Pay-per-credit influences financial aid

Mickayla Miller
Associate Copy Editor

As the end of the semester winds down, it’s hard to not think about what the next year has to bring. For many students in Millersville, these plans include returning in the fall to yet another semester, filling out scholarship forms and making sure they meet the registration deadline.

This year, sophomores, juniors and seniors all noticed a bit of a change to their bills; this is because Millersville University enacted a new model for their tuition billing which is a “pay-per-credit” model; in other words, students pay for the credits they take. This change left some people with higher amounts to pay than what was previously thought.

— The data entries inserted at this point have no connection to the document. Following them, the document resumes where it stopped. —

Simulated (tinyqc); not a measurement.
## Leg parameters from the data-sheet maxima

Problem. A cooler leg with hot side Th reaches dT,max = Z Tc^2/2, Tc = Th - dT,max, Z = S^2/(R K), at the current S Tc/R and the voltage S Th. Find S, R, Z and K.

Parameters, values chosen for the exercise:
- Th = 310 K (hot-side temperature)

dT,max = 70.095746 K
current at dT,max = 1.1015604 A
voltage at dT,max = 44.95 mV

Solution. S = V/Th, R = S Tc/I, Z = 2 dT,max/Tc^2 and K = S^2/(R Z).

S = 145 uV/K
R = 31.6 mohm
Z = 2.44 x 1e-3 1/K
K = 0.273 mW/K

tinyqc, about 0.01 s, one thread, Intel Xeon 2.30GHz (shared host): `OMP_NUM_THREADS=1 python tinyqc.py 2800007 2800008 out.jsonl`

This may have led to some misdirected anger to the Financial Aid Department, as students might not have known about the new information, or, if they did, they did not ask about it.

“Most students didn’t know about the per-credit-tuition model… It was everywhere, but most students did not call and complain. The information was put out there, I just don’t think most folks read it,” said Dwight Horsey, Director of Financial Aid and Assistant Vice President for Enrollment Management.

During the winter break, in past years, students would receive a check for extra funds from loans, and the funds would be used to purchase books and other things needed; however, this semester, the funds arrived later. This was also due to the new pay-per-credit tuition model. “Because of the new tuition model, when you register for new classes, your financial aid is based on your registration. If you register for 12 credits, you’re eligible for 12 credits of benefits. In the past, it was one charge,” Horsey said.

“The reason we wait is because if we give the refund the first day of classes, and you add or drop a class, I have to now come back to you and ask you for that money back. No one wants to give money back,” Horsey said. “However, we do have emergency loan funds, if a student really needed that money before the drop/add date, we could help them with an emergency fund loan.”

Because students were paying for the number credits they were taking, instead of one flat charge, the university allocated funds to help with the gap, which may have made the students unable to attend. It’s called the MU Grant, and $1.1 million was set aside to help those that need it. “Not everyone is going to see that [money], but [if] people come and say they need help, we will find the resources to help cover financial aid,” Horsey said. However, it is too late this semester to tap into these funds; the best time to look into it is when bills are due, Horsey added.

While it may be too late this semester to get extra funds in the form of scholarships or grants, it’s not too late to start thinking about the upcoming fall semester. “The biggest, most important thing students can do in the summer is work and save as much money as they can,” Horsey said. “If nothing else, you definitely have to save money for books.”

According to Horsey, perhaps one of the most under-utilized resources that Millersville has to offer is the Millersville Scholarship Database. Freshmen don’t have much use for it, as students must have a Millersville GPA before applying. “Unfortunately most of our scholarships aren’t known about,” Horsey said. “[The database] makes it easy for you.”

Many may find the Financial Aid Department intimidating, but Horsey stressed that they’re more like counselors, rather than accountants. “We’re in a business of truth telling in financial aid… We’re always going to be honest with students, because we’re not salesman here,” Horsey said. “What we try to do is make it easy for you.”

Next year, be sure to stop by the Financial Aid Department, to look into what opportunities may be had. “I do wish more people knew what we did,” Horsey said. “Our job is to help you to the best of our ability, and that’s what we’re here to do.”